According to Dr. Clarissa Pinkola Estés in Women who Run with the Wolves, the “Bone Woman,” or La Huesera, “collects and preserves that which is in danger of being lost to the world.” A Mexican myth sees her scouring the mountains and riverbeds for the remains of wolves, assembling what she finds to recreate the animal as though an ivory sculpture that will eventually become reanimated, ultimately reborn as a human woman freely laughing towards the horizon. They say she provides a glimpse of the soul when all seems to have been lost, less a monster to fear in the shadows than a necessary entity reminding us of what we still have. Thus we’re not wrong to question her place in Michelle Garza Cervera’s Huesera.

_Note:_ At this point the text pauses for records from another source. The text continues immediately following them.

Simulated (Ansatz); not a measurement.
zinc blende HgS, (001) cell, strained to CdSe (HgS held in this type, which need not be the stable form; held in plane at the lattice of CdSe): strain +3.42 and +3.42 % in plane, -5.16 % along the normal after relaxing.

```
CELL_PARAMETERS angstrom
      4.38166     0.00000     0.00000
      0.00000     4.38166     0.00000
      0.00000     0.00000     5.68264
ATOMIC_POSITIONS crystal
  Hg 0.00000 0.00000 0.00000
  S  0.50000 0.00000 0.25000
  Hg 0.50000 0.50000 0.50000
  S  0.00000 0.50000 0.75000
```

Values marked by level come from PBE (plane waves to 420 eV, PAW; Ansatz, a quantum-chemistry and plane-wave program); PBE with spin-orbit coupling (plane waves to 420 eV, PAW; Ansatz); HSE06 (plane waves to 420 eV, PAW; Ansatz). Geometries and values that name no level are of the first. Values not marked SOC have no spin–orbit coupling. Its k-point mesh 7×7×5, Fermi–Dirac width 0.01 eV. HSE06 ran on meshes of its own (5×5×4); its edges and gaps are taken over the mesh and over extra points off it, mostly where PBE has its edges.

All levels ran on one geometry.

This is because Valeria (Natalia Solián) has been haunted ever since discovering she’s pregnant. She and her husband Raúl (Alfonso Dosal) are ecstatic about the news, their attempts seemingly long-overdue. As such, the terror felt upon seeing faceless visions in the distance become unnerving. It’s as though a demonic presence has manifested to steal this child or, worse, trick Valeria into destroying it before it ever sees the light of day. And because we’re trained to see such horrors as bad omens, we can’t help worrying for this young family and what dark fate that may await them if they’re unable to escape the clutches of this presence. We’re also, however, trained to fear more for the child than the mother.
This is intentional. Cervera introduces her La Huesera as a predator seeking to take what’s not hers. She does so with a ghostly apparition of broken limbs crawling across the floor, waking Valeria up at night to enter the real world by way of her nightmares. As the story progresses, though, we find out that appearances can be deceiving; while this supernatural woman risks destroying their familial unit, one could argue the baby itself is also tearing apart Valeria’s identity. We recognize the contrast when her sister (Sonia Couoh’s Vero) refuses to give congratulations, bitter that Valeria never showed an interest in her nieces and nephews. And we see it when this mother-to-be begrudgingly readies to transform her woodworking furniture studio into a nursery.
Why that room and not Raúl’s music studio? To hear Valeria tell an old flame named Octavia (Mayra Batalla), it’s because power tools and infants don’t mix. She’s not wrong. People generally find ways to adjust without literally replacing past with future, though. So what is actually happening? If we move away from American notions of monsters in the night and dig deeper into the metaphors that arise from a myth such as La Huesera, we must look for that which is in need of repair. What if the Bone Woman isn’t trying to take at all? What if she’s collecting the “bones” that will rebuild what was lost—namely, Valeria herself? It just happens the pieces necessary for her happiness demand the baby be removed.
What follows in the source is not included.